>> Expect inconsistency.
Ungroomed wilderness snow can change with every turn. Look for clues to surface consistency (like glinting ice or swirling drift patterns) and continually adjust your technique (see Ski Any Conditions). Also, watch for bulges that indicate subsurface hazards such as logs and rocks; give them a wide berth.
>> Stay centered.
Use a neutral, athletic stance: shoulders square, hands up, legs flexed at the ankle and knee. Variable snow—especially if it’s deep and heavy—can throw you forward and back, so stay ready and light on your feet.
>> Bust the crust.
If you’re punching through a thin snow layer to softer stuff below, try to distribute your weight evenly on your skis and stay on top. If that’s not possible, use short jump turns to power through, and keep your shins pressed against your boot to get better purchase with your skis’ edges.
>> Drop your ego.
Stop often to evaluate terrain, descend slowly, and don’t be afraid to use beginner techniques like snowplowing or sidestepping. Groomed-hill skills don’t necessarily translate off-piste, and hazards aren’t marked. “Realize that you won’t be as gnarly or as fast a skier in the backcountry as you are at a resort,” says Mike Hattrup, a one-time U.S. Ski Team mogul champ turned backcountry king.

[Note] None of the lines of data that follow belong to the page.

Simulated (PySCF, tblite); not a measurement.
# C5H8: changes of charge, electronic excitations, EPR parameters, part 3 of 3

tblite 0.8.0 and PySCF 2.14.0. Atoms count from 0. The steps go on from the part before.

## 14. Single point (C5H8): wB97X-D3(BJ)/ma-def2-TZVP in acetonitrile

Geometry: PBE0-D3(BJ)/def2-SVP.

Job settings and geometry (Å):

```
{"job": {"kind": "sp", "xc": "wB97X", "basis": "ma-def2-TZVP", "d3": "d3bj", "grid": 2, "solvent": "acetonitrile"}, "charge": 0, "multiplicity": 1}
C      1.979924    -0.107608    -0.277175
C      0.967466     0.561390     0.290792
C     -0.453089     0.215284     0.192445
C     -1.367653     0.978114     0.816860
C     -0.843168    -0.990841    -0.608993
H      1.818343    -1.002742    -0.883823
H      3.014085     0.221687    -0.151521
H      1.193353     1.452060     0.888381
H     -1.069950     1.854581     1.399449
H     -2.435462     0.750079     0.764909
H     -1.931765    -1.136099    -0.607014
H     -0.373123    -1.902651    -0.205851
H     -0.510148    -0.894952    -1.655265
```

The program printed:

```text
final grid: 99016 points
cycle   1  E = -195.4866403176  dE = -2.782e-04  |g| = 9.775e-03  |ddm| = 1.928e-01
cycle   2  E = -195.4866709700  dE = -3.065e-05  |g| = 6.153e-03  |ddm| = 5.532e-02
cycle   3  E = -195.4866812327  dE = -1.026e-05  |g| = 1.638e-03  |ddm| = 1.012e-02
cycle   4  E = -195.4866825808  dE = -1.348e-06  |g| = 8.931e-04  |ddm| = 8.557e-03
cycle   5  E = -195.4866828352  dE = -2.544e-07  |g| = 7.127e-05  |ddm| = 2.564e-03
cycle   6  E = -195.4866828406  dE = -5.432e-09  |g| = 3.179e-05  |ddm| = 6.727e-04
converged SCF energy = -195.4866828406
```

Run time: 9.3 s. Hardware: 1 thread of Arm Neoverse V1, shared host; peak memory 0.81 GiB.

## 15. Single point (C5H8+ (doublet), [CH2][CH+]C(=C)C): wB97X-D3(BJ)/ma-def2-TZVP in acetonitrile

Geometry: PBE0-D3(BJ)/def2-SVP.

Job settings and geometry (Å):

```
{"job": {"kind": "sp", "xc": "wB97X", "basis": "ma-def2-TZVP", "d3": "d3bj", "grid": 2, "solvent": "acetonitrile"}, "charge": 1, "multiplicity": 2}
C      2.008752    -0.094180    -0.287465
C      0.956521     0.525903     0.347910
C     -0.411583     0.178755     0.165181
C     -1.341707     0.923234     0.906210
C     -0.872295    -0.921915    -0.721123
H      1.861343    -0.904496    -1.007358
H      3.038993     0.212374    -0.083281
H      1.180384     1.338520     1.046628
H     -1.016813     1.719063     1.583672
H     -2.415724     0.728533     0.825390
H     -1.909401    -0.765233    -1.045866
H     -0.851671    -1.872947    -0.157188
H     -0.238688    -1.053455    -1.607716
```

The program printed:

>> Know how to self-arrest.
Before going out, practice stopping techniques. With poles: Use your armpit as a fulcrum and gradually lever the pole’s tip into the snow. Without poles: Flip onto your stomach with your head uphill and dig your boot tips in.
>> Manage your pack.
You’ll be skiing with 10 to 50 pounds of weight, which shifts your center of gravity higher and makes turns more difficult. Counter the effects: Add a slight forward lean to your athletic stance and prep preseason with core- and balance- building moves like planks, crunches, squats, and lunges. Don’t like skiing with a load? Opt for a basecamp and day-tripping setup.